#44: James Pond 2: Codename Robocod (Millennium, Amiga, 1991)
Christmas is a subject that’s fairly unavoidable when discussing James Pond 2: Codename Robocod, a game that is absolutely drenched in its trappings. First and foremost, the plot revolves around the villain, Dr. Maybe, stealing all the toys from Santa’s workshop, which also serves as the game’s setting. But it goes deeper than that. There’s the forced cheerfulness of the fixed grins on the faces of its characters and the relentlessly upbeat music that never, ever goes away. There’s not one but two puns of exactly the caliber you might expect to find in a Christmas cracker joke right there in the name. And there’s even a bit of crass commercialism in the form of the introductory cutscene which devolves, without warning, into an advert for a particular brand of chocolate biscuit.
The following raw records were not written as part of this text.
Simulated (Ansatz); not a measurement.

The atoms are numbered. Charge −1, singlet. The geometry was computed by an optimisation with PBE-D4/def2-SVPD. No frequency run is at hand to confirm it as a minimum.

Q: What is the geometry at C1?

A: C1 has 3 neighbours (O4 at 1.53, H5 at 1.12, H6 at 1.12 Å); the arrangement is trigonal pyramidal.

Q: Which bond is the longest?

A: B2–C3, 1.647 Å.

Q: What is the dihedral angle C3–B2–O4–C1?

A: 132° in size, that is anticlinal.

James Pond 2 plays out as a fairly standard platformer with heavy inspiration from Super Mario Bros., with one exception; the suit that gives Pond his codename which allows him to vertically extend his torso… pretty much indefinitely and grip hold of any ceiling that he meets through this extension. Perhaps an interesting and unique game could be made that took this mechanic and ran with it, but whatever it may be, James Pond 2 is not that game. Past the early stages, there are very few levels that make any actual use of the gimmick, as if the designers got bored with it and wanted to move onto something new. Which, to be fair, they do; one could not describe this game as lacking in variety. No, it flits between ideas at a rather rapid rate, like a kid on Christmas morning jumping from one new toy to another. One moment you are bouncing around a level made of jelly where the screen is, for no particular reason, upside down, the next you are donning a shower cap and piloting a flying bathtub through a world of soap suds and rubber ducks.